API Rate Limiter Design
Allow a client to send a fixed number of requests in a given time window. If the number of requests in the time window exceeds, then deny the current request.
Requirements
Non Functional Requirements
- Highly Available.
- The system should take minimum time to process and should not increase the wait or loading time for the user.
Functional Requirements
- Should be configurable for plug and play for any client to use.
- Should be configurable to accept the number of requests and the time window for the same.
Algorithms
- Fixed Window - 0-100ms, 100-200ms, etc.
- Sliding Window - Checks the window from the current time and checks if the request can be processed.

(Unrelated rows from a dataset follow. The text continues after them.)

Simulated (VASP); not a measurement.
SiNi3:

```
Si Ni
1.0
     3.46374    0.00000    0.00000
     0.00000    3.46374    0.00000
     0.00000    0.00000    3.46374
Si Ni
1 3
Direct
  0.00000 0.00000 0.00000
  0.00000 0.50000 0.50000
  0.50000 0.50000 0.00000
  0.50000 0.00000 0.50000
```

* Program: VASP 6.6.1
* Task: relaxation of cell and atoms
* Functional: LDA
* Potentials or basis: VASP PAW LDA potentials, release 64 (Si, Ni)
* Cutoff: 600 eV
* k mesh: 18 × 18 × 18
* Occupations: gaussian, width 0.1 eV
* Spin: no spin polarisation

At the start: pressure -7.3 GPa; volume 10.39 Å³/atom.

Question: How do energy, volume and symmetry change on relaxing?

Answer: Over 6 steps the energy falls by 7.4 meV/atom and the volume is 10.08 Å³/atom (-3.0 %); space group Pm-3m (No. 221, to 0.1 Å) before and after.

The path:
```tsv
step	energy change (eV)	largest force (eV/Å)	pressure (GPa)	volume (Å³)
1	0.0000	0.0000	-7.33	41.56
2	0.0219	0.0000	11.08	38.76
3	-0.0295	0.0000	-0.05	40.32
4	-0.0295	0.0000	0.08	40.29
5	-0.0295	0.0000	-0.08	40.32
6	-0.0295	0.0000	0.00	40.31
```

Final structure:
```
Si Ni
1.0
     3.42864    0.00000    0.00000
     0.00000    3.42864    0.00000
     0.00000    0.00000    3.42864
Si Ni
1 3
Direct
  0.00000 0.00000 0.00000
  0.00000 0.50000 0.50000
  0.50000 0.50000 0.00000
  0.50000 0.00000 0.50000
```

Low-Level Design - In Memory Solution
A basic interface RateLimiter would be created with a function that will accept clientId
public interface RateLimiter {
boolean canAllow(String clientId);
}
Now this interface can be extended to provide the capabilities required. It can use Fixed Window Algorithm or Sliding Window Algorithm to evict previous entries.
A concrete implementation for the same with Sliding Window would look like this.
public class BasicSlidingWindowRateLimiter implements RateLimiter {
private ConcurrentHashMap<String, Queue<Long>> map;
private final int TIME_WINDOW = 60000; // 1 minute
private final int REQUEST_LIMIT = 5;
public BasicSlidingWindowRateLimiter() {
this.map = new ConcurrentHashMap<>();
}
@Override
public boolean canAllow(String clientId) {
long currentTimeInMillis = System.currentTimeMillis();
Queue<Long> queue = map.getOrDefault(clientId, new ConcurrentLinkedDeque<>());
if (queue.isEmpty()) {
queue.add(currentTimeInMillis);
map.put(clientId, queue);
map.put(clientId, queue);
return true;
}
while (!queue.isEmpty() && queue.peek() < currentTimeInMillis - TIME_WINDOW) {
queue.poll();
}
if (queue.size() > REQUEST_LIMIT) {
return false;
} else {
queue.add(currentTimeInMillis);
map.put(clientId, queue);
return true;
}
}
}
Memory Estimation
Queue Memory Approximate Estimation -
| Variable | Space Assumed |
|---|---|
| size | 4 bytes |
| Node first | 4 bytes |
| Node last | 4 bytes |
| Total | 12 bytes |
HashMap Memory Approximate Estimation for 1 ClientId -
| Variable | Space Assumed |
|---|---|
| key (String Reference | 4 bytes |
| Queue Reference - Assuming 10 Entries at peak for 1 Bucket | 4 bytes |
| hashCode for Map | 4 bytes |
| next - Map Property | 4 bytes |
| hashCode for Map | 4 bytes |
| loadFactor, initalCapcity and size (Map Properties) | 8 bytes |
| header (Map Property) | 8 bytes |
| Total | 32 bytes |
Assuming the scale for about 100K active clients - We’ll end up with - (Key Reference 4 bytes + Queue Reference 4 bytes + Header for each record 8 bytes + Queue Size of 10 for each Record of approximately 8 bytes) * 100K = 96,00,000 bytes = 9.6MB
Scaling
The above in-memory solution looks great on paper but when it comes to real-world scenarios for example - 100k Requests per Minute with varing traffic and request conditions, it can go out of memory as well.
One of the solves for that would be to keep the HashMap<String, Queue<Long>> structure in a Redis.
Caching and Sharding
The above solution can also be cached and shard based on clientId. Consistent Hashing can be used here. Cache Eviction Policy can be LRU.